Best Licensed Music in Games
Image: Kate Gray / Nintendo Life

You know that feeling you get when you're driving down a highway at sunset, and the perfect song comes on the radio? All of a sudden, it feels like you're in a music video, or that bit at the start of a '90s teen movie, where everything is sparkling and perfect. The music becomes a soundtrack, and your life becomes a story.

There are a few brilliant moments like this in media, too — ones that deploy the right song at the right moment for a perfect synergy of feelings. Think of how Edgar Wright uses licensed music in his films to underline tense, snappy moments and add comedy, or the use of Don't You (Forget About Me) at the end of The Breakfast Club, or the Imogen Heap-scored season 2 finale of The O.C., which became so iconic that it got its own SNL skit.

Just like movies and TV, video games have been slowly, but surely learning to marry music and mechanics to create something greater than the sum of its parts. It's not that widespread of a practice, admittedly — the cost of licensing music in perpetuity is prohibitively expensive even for the more moneyed studios — but when they get it right, they get it right.

So, here's our list of some of the best uses of licensed music in video games. Imagine the satisfying ka-chunk of a Walkman play button as we begin, and make sure to fast-forward down to the bottom of page two to have your say in our polls...

Tony Hawk's Pro Skater 1 + 2 (Switch)

Tony Hawk's Pro Skater was instrumental (pun intended) in shaping the musical tastes of teens and tweens across the world, as well as in introducing the idea of music promotion through games — but special mention has to go to Goldfinger's Superman, a song so closely entwined with the skater series that the band has credited Tony Hawk with the song becoming their greatest hit. It wasn't even a radio single!

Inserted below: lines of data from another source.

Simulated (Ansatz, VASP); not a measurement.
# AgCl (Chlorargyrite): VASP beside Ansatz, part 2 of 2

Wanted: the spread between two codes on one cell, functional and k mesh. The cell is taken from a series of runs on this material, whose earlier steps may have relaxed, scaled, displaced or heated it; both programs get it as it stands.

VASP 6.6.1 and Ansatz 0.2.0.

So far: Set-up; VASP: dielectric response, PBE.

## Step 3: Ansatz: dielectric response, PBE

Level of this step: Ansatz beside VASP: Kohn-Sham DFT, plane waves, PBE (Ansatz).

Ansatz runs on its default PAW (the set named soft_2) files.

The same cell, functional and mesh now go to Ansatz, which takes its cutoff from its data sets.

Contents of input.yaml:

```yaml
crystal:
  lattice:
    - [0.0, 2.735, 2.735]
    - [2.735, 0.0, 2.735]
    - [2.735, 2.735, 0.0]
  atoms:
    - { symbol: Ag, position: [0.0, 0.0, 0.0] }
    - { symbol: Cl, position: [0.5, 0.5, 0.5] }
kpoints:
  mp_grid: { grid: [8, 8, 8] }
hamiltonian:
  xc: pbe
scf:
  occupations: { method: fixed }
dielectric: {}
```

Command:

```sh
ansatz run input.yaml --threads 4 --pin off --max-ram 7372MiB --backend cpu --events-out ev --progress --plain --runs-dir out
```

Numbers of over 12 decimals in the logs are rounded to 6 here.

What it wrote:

BioShock: The Collection (Switch)

If we can't have Fallout on this list, at least we can have Bioshock, a series that was happy to incorporate both time-period-appropriate and entirely anachronistic music into its scenes. While it could be argued that 'Beyond the Sea' is a little lyrically on-the-nose when it comes to Bioshock's themes and setting, it doesn't really matter too much in this case, because the combination of the loungey '50s vibe and the oddly melancholy tone of this song are enough to pull it out of being too much. It's just perfect.

Please note that some external links on this page are affiliate links, which means if you click them and make a purchase we may receive a small percentage of the sale. Please read our FTC Disclosure for more information.

Bayonetta (Switch)

This super-poppy remix of Fly Me To The Moon sounds like it should be in a Dance Dance Revolution game, but no! It's the soundtrack to Bayonetta kicking angel butt, and it serves as a gorgeously upbeat, goofy cover that makes you want to roundhouse Metatron right in his stupid face with your ludicrously long legs. The moon theme was continued in Bayonetta 2 with Moon River, and Moonlight Serenade in Bayo 3, but let's be honest: this was the best one.

Grand Theft Auto: The Trilogy - The Definitive Edition (Switch)

GTA's radio is not like many other games on this list. Instead of deploying one perfect song at the perfect moment, instead the radio soundtracks all the terrible decisions you make while you drive through the trilogy's many locations. That means that every player's experience is different — perhaps your most memorable moment was set to Kim Wilde's 'Kids in America', or maybe you have fond memories of crashing into pedestrians to Heart's 'Barracuda'. Either way, plenty of bops to be found here.

This one makes us think of Breaking Bad, too

Marvel's Guardians of the Galaxy: Cloud Version (Switch eShop)

Peter Quill's whole thing is his Walkman. Well, that and his cool-guy refusal to follow rules. So, it makes sense that the Guardians of the Galaxy game would take that theme and run with it. Composer Richard Jacques replaced the '70s songs on Quill's mixtape for '80s bangers, and deployed them carefully and sparingly at exactly the right moments to make you feel like a powerful superhero who chooses his own soundtrack. We've picked the Huddle moment here, which requires players to execute a pep-talk perfectly if they want the music to hit just right.

Fuser (Switch)

Is it cheating to have a music game on here? No. We make the rules. But the reason Fuser is here, and not any other rhythm games, is because it lets the player dictate how the music sounds. A rhythm game usually asks you to play a song exactly right; Fuser puts the control in the hands of the DJ, providing you only with a catalogue of songs to add into the mix, and asking you to hit the beats. You are the one that makes it good, and like in the example above, you can make it really good. Fuser provides a lot of power with its tools, and then leaves the execution up to you.

Burnout Paradise Remastered (Switch)

Don't you just get tingles when you hear the first few Slash-strummed notes of Paradise City? What a song to introduce the sun-scorched world of Burnout Paradise that goes by the same name (don't tell anyone, but it's just a fictionalised mish-mash of Californian towns). Alongside Guns 'N' Roses, Burnout Paradise also pulled from the soundtrack stylings of Tony Hawk's Pro Skater, putting names like Faith No More and Jane's Addiction on playlists once more.